In times of plenty, notes Kingston, adultery might have been "only a mistake"; when the villagers needed everyone to work together to provide food, however, it became a crime.
The story of No-Name Woman serves as a backdrop for Kingston's own experience growing up as a Chinese-American, torn between the world of Chinese customs and traditions that surround her like "ghosts" and her new, permissive American environment. (Note that for Kingston's mother, the word "ghost" is used in the opposite sense, to refer to the Americans themselves.) Kingston's struggle is especially difficult because she is effectively forbidden from talking about it with anyone. "You must not tell anyone," her mother tells her "a powerful, ironic opening sentence to a memoir. As the subject is forbidden, Kingston knows nothing about her aunt beyond the broad details of the story, and instead must make up her own stories and scenarios about her aunt. This forced fabrication presents us with another dichotomy, that of fiction versus truth. Is Kingston probing what really happened to her aunt, or is she simply making up stories to satisfy herself? Is she doing justice to her aunt's memory or harming it? The ambiguous nature of "talk-story," a blend of the real and fantastic, surfaces again and again throughout the book. How is Kingston, in trying to make sense of her own life, able to tell from these talk-stories what is peculiar to her own family and what is true for all Chinese "or, more importantly, what is Chinese and what is "the movies"?.

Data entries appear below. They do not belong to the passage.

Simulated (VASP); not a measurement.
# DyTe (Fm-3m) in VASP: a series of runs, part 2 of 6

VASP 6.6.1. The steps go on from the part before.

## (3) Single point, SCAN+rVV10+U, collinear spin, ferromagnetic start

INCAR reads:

Stylistically, "No-Name Woman" is a blend of imaginative detail, rich metaphor, and personal musings. The "narrative" jumps back forth between past and present, fact and fiction, Kingston's life and the society in which her aunt lived. A description of how it was vital in the village to eliminate sexual attraction among kinsmen segues into Kingston's own peculiarities about making herself attractive to boys.